Four years ago, when NFL player and former University of Virginia star Chris Long climbed Mount Kilimanjaro in Tanzania, he discovered a new passion and purpose beyond football: providing clean, accessible drinking water to rural communities in East Africa.
As he spent time in the local villages during that trip in 2013, he witnessed not only the beauty of the region and the graciousness of the African people, but also extreme poverty and a dire need for drinking water. It is estimated that 23 million people in Tanzania lack access to this precious natural resource.
“If you saw where they were getting water from, it’s disgusting,” Long told University of Virginia Darden School of Business students while leading a discussion in Professor Peter Debaere’s “Global Economics of Water” course.

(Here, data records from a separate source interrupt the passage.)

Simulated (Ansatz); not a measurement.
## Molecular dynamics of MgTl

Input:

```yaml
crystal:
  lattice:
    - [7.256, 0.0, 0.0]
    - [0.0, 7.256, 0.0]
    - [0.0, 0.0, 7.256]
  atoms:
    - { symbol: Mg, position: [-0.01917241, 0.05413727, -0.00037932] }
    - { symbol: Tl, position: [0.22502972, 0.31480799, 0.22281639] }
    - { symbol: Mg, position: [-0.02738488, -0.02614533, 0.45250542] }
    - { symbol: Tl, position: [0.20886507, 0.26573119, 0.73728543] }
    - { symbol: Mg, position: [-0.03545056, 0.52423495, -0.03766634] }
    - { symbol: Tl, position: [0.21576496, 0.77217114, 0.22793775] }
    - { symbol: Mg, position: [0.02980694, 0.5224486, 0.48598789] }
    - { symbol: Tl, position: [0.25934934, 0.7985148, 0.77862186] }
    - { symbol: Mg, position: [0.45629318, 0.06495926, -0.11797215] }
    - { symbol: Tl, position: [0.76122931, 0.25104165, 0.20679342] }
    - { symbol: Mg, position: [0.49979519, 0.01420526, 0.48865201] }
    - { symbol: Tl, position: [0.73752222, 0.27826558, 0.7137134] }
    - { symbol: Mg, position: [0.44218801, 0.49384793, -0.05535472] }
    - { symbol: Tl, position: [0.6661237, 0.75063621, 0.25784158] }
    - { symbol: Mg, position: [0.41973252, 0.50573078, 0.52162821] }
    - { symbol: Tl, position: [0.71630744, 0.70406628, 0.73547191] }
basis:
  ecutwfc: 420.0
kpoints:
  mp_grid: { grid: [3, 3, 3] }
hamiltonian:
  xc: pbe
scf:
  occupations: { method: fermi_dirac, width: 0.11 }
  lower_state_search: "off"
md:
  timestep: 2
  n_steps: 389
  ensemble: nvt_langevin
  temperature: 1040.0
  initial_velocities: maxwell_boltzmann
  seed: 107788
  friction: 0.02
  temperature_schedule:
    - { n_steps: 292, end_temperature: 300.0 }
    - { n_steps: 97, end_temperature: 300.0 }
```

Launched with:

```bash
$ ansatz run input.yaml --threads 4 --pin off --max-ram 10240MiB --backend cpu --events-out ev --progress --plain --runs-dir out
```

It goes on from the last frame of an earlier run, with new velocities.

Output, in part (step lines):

Never having traveled to a developing country, what Long observed in the sub-Saharan region changed him. He knew he needed to act and decided that “clean water was it” for him.
In 2015, Long founded the Waterboys Initiative, which unites NFL players and fans to raise awareness and funds with a goal to install 32 deep borehole wells in East Africa, representing the 32 teams in the National Football League. Each well costs $45,000 and serves up to 7,500 people.
To help reach their goal, Long and Waterboys partnered with WorldServe International, a Missouri-based nonprofit that drills and installs clean water wells in sub-Saharan Africa. Every day, 1,000 children under the age of 5 die because of unsafe water and poor sanitation, according to the organization.
In Debaere’s class, the defensive end described his experience with Waterboys and his ultimate goal to provide clean, accessible water to more than a million people and fundraise across all four major professional sports. To date, the initiative has raised more than $1 million.
In addition to providing villagers with clean drinking water, Long outlined other social, environmental and economic benefits of his work.
“When you implement clean water, it’s not just giving people something to drink,” he said. “Health improves, hygiene improves, the economy improves, agriculture improves, education improves and kids aren’t missing school.”
Small towns and villages in the sub-Saharan region will often send women or young girls to walk miles in extreme heat to fetch water, leading to educational and economic opportunity gaps for women and girls. “So clean water is also a gender-equity issue,” Long added.
Despite a successful NFL career and his 2017 Super Bowl win with the New England Patriots, Long credits his work with Waterboys as one of his proudest accomplishments and a meaningful way to contribute to society. “Clean water is an efficient way to change the world,” he said.
In addition to hosting distinguished guests in his course, Debaere conducts research on water markets and the global economic impact of water. With environmental science professor Michael Pace and associate civil engineering professor Teresa Culver, Debaere leads efforts to address global water concerns among UVA’s Darden School of Business, the School of Architecture, the Frank Batten School of Leadership and Public Policy, the College of Arts & Sciences and the School of Engineering. A team from those schools, in collaboration with the Center for Global Health organizes UVA’s observance of World Water Day on March 22. A full schedule of panel discussions and activities related to water infrastructure are planned from March 15 through April 13.